Choose Your Own Adventure
What’s the first thing you do when you get on an airplane? I don’t know about you, but I am one of those people who immediately opens up the in-flight magazine to study the world map and check out all the cool places I hope to travel to in the not-too-distant future. This slight obsession with maps is one of the things that makes traveling in the Boundary Waters right up my alley.
In any given year, planning for our trip starts back in January when we pull out all of the maps that we have accumulated over the years and start planning a route for the coming summer. We pick an entry point and an exit point and then determine where to go in between. There are so many lakes in the Boundary Waters to choose from that the options are endless. Looking at those maps on a cold winter night in Chicago stirs our imagination and makes us eager for another canoe country adventure. Sometimes, it’s hard to fall asleep with all those visions of canoes, loons and campfires dancing in our heads.
Regardless of the itinerary, the map becomes an essential piece of gear, and we spend countless hours of our journey consulting it. Whether it is planning the day’s route, navigating the lakes, guessing which campsites seem most promising, judging which bays and coves seem worthy of a detour or reliving the day’s highlights, our trusty maps provide us with the best clues for making our decisions.
We Portage for Fun!
One of the major considerations in planning a route is deciding how much of a challenge you are up for as there is much more to the Boundary Waters than simply paddling a canoe. To get from one lake to the next, you often have to carry your gear and canoe along a trail through the bush. In canoe country, this is called a portage, and these can vary considerably in length and difficulty. Portages are measured in rods which is approximately 16 feet or the length of a canoe. Some are reasonably short, 5-15 rods or so, and provide a pleasant opportunity to stretch the legs. But the 200+ rod portage is an entirely different story. These are serious undertakings that often involve some modest gain and loss of elevation, muddy trails and some quality time with the Minnesota state bird, a.k.a. the mosquito.

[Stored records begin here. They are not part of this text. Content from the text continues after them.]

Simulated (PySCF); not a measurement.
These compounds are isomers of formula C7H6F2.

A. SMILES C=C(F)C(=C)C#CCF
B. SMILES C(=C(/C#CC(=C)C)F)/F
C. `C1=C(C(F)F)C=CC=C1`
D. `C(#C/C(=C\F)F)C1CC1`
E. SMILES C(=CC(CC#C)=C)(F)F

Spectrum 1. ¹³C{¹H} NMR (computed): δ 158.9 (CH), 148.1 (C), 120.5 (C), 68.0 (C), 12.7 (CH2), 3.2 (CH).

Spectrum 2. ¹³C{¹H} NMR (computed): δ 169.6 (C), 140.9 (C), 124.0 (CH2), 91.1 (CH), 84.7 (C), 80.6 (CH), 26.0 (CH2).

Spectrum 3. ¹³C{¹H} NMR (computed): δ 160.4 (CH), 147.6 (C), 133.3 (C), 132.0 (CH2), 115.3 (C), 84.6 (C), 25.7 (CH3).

Portaging is a multi-step process: unload the canoe, put as much gear as you can carry on your back, haul it to the end of the trail, drop everything and repeat. Once you have all of your gear on the other side, it’s time to put the canoe back in the water, load it up again and start the process all over. Most people in the Boundary Waters have a love/hate relationship with portaging, and we probably fit in that category, too. The payoff at the end of the trail, of course, is a new lake and another opportunity for adventure.
This Year’s Route
Whenever we go to the Boundary Waters, we tend to choose routes that can be reached easily just to the east of the town of Ely. There are three convenient entry points in this area. From north to south they are: Moose, Snowbank and Lake One, and, in previous years, we have chosen routes that explored the lakes and rivers that radiate to the east from each of these entry points.
This year, we opted for a more ambitious trip and started all the way to the north at Moose Lake, eventually finding our way out at Lake One. It was kind of a super-route that combined the far northern, eastern and southern portions of this area of canoe country. The following is a day-by-day breakdown of our itinerary, including the lengths of portages we encountered as well as an estimate of the miles paddled.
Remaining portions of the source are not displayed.